The matching problem of loss function and corresponding code

Question

The matching problem of loss function and corresponding code

yjh576 opened this issue 4 years ago · comments

There are several lines code in function SoftTripletLoss
triple_dist = torch.stack((dist_ap, dist_an), dim=1)
triple_dist = F.log_softmax(triple_dist, dim=1)
mat_dist_ref = euclidean_dist(emb2, emb2)
dist_ap_ref = torch.gather(mat_dist_ref, 1, ap_idx.view(N,1).expand(N,N))[:,0]
dist_an_ref = torch.gather(mat_dist_ref, 1, an_idx.view(N,1).expand(N,N))[:,0]
triple_dist_ref = torch.stack((dist_ap_ref, dist_an_ref), dim=1)
triple_dist_ref = F.softmax(triple_dist_ref, dim=1).detach()
oss = (- triple_dist_ref * triple_dist).mean(0).sum()
return loss
I think it should be:
triple_dist = torch.stack((dist_ap, dist_an), dim=1)
triple_dist = F.log_softmax(triple_dist, dim=1)
mat_dist_ref = euclidean_dist(emb2, emb2)
dist_ap_ref = torch.gather(mat_dist_ref, 1, ap_idx.view(N,1).expand(N,N))[:,0]
dist_an_ref = torch.gather(mat_dist_ref, 1, an_idx.view(N,1).expand(N,N))[:,0]
triple_dist_ref = torch.stack((dist_ap_ref, dist_an_ref), dim=1)
triple_dist_ref = F.softmax(triple_dist_ref, dim=1).detach()
# loss = (- triple_dist_ref * triple_dist).mean(0).sum()
loss = (- triple_dist_ref[:,0] * triple_dist[:,0]).mean()
return loss

your code is : -log{exp(F(x_i)F(x_i,p))/[exp([F(x_i)F(x_i,p))+exp([F(x_i)F(x_i,n))]} - log{exp([F(x_i)F(x_i,n))/[exp([F(x_i)F(x_i,p))+exp([F(x_i)F(x_i,n))]} , which is not consistent with the loss in your paper.
my modified code is : -log{exp(F(x_i)F(x_i,p))/[exp([F(x_i)F(x_i,p))+exp([F(x_i)F(x_i,n))]}, which is consistent with your paper. However, the performace of my modified code is worse than you original code.
I can't understand the question above.
I'm looking forward to your reply!

Yixiao Ge · Answer 1 · Thu Apr 30 2020 20:35:03 GMT+0800 (China Standard Time)

Hi,

Our code you mentioned is exactly consistent with the loss function Eq. (8) in our paper (https://openreview.net/pdf?id=rJlnOhVYPS). I guess you have mistaken Eq. (7) as our loss function, but in fact, Eq. (7) serves for Eq. (8). Please check it again.

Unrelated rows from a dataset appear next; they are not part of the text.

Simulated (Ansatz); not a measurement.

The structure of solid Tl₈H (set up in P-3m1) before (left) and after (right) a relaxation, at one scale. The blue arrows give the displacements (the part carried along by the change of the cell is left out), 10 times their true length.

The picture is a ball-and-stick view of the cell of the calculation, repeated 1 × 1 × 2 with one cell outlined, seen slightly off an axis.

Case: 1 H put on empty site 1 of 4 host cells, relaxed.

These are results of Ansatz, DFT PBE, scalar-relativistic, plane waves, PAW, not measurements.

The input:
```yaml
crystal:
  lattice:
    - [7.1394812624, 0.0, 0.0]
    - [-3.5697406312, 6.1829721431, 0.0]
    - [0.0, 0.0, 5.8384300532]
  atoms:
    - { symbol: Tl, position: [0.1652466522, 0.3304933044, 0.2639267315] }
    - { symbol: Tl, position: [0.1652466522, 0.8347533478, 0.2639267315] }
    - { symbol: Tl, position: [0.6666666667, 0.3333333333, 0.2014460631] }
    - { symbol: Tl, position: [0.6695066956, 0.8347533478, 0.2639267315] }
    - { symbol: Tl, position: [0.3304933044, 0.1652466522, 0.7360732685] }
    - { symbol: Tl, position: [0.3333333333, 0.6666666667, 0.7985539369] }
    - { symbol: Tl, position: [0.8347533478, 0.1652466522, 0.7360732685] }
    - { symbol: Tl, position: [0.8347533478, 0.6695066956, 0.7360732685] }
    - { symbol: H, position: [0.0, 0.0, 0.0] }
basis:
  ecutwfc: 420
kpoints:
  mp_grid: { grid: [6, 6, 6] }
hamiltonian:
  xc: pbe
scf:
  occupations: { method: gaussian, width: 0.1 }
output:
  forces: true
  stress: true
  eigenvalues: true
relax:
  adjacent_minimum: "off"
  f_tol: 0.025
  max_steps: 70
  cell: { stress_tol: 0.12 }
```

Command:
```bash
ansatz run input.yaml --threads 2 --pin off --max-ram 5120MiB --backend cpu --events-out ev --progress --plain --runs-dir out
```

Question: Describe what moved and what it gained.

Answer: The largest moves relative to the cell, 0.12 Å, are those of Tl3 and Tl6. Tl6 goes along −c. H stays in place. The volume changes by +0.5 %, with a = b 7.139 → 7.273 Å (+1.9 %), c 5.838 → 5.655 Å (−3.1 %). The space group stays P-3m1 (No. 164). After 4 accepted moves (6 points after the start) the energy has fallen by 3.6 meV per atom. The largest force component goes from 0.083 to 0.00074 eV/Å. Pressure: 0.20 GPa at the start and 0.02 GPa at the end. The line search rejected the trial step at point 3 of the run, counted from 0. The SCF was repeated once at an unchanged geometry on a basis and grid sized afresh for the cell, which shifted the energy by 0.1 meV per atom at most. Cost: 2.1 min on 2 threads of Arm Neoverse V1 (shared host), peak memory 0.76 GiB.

Our loss function is a binary cross-entropy loss with soft labels.
For example, the conventional binary cross-entropy loss with hard labels is -qlogp-(1-q)log(1-p), where q is either 0 or 1 and p is within [0,1]. In our loss function, q and p are both within [0,1].

Yixiao Ge · Answer 2 · Thu Apr 30 2020 20:37:53 GMT+0800 (China Standard Time)

Your modification could be seen as -qlogp, losing half of the regularization.

Junhui Yin · Answer 3 · Thu Apr 30 2020 20:59:07 GMT+0800 (China Standard Time)

Thank you for your quick reply.
Sorry, I make a mistake. It is really correct that the conventional binary cross-entropy loss with hard labels is -qlogp-(1-q)log(1-p). I understand it. Thank you.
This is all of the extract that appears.